Full Text Search Engine Server for Java
User Guide
Setup
-
Download this Project.
-
Run
$ cd FTServer
$ mvn package cargo:run
-
Press [Ctrl-C] to stop the container
Input a Full URL to index the Page, then search.
Move page forward by re-indexing the page.
Search Format
[Word1 Word2 Word3] => text has Word1 and Word2 and Word3
["Word1 Word2 Word3"] => text has "Word1 Word2 Word3" as a whole
Search [https] or [http] => get almost all pages
Developer Guide
Dependencies
The Results Order
The results order based on the id() number in class PageText, descending order.
A Page has many PageTexts. if don't need multiple Texts, modify Html.getDefaultTexts(Page), returns only one PageText (the page description text only, Config.DescriptionOnly=true ).
the Page.GetRandomContent() method is used to keep the Search-Page-Content always changing, doesn't affect the real PageText order.
Use the ID number to control the order instead of loading all pages to memory.
Search Method
search (... String keywords, long startId, long count)
startId => which ID(the id when you created PageText) to start, use (startId=Long.MaxValue) to read from the top, descending order
count => records to read, important parameter, the search speed depends on this parameter, not how big the data is.
Next Page
set the startId as the last id from the results of search minus one
startId = search( "keywords", startId, count);
nextpage_startId = startId - 1 // this 'minus one' has done inside search()
...
//read next page
search("keywords", nextpage_startId, count)

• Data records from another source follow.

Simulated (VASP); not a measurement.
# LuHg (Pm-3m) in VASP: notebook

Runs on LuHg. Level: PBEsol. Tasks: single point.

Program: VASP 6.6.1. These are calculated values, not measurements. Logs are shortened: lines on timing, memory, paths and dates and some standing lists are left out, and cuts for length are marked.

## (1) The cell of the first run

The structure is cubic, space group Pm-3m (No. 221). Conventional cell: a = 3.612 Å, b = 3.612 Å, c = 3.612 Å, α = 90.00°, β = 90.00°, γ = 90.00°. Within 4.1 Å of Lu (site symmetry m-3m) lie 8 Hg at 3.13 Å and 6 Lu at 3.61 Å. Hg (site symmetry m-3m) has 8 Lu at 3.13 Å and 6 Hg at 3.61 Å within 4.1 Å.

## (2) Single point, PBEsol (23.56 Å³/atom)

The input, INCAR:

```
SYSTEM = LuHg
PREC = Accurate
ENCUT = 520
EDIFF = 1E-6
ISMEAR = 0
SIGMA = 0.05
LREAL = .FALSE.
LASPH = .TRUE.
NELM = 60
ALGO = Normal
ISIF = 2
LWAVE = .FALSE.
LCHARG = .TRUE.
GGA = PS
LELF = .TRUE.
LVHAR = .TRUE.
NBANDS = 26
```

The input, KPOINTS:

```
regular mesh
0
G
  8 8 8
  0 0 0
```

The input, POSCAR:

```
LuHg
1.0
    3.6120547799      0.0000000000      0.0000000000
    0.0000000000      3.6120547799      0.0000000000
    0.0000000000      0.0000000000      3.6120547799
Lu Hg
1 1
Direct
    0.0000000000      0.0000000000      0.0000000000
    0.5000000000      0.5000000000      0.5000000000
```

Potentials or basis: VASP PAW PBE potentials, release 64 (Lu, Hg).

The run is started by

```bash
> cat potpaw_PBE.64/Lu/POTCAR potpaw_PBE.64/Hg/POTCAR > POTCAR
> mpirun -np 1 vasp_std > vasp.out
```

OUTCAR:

mostly, the nextpage_startId is posted from client browser when user reached the end of webpage, and set the default nextpage_startId=Long.MaxValue, in javascript the big number have to write as String ("'" + nextpage_startId + "'")
Private Server
Open
public Page Html.get(String url);
Set your private WebSite text
Page page = new Page();
page.url = url;
page.title = title;
page.text = replace(doc.body().text());
page... = ...
return page;
Configure Cache
Setting JVM Memory from FTServer/.mvn/jvm.config , default is 4GB.
Setting Index Readonly Cache (Readonly_MaxDBCount) from FTServer/src/main/java/ftserver/Config.java .
Stop Tracker daemon
Why does Tracker consume resources on my PC?
[user@localhost ~]$ tracker daemon -k
[user@localhost ~]$ rm -rf .cache/tracker/
Set Maximum Opened Files Bigger
[user@localhost ~]$ cat /proc/sys/fs/file-max
803882
[user@localhost ~]$ ulimit -a | grep files
open files (-n) 500000
[user@localhost ~]$ ulimit -Hn
500000
[user@localhost ~]$ ulimit -Sn
500000
[user@localhost ~]$
$ vi /etc/security/limits.conf
* hard nofile 500000
* soft nofile 500000
root hard nofile 500000
root soft nofile 500000
Set File Readahead(RA) lower
[user@localhost ~]$ sudo blockdev --report
//if Readahead(RA) bigger than hardware speed, can set it lower.
//it depends on hardware parameters.
[user@localhost ~]$ sudo blockdev --setra 128 /dev/sda
[user@localhost ~]$ sudo blockdev --setra 128 /dev/dm-0
[user@localhost ~]$ sudo blockdev --setra 128 /dev/dm-1
[user@localhost ~]$ lsblk -o NAME,RA
[user@localhost ~]$ free -m
[user@localhost ~]$ sudo sysctl vm.drop_caches=3
Add Firewall Port for remoting access
[user@localhost ~]$ firewall-cmd --add-port=8088/tcp --permanent
Set Java Version
//Java 11 Version
export JAVA_HOME=/usr/lib/jvm/java-11-openjdk
//Java 18 Version
export JAVA_HOME=/home/user/Downloads/jdk-18.0.1.1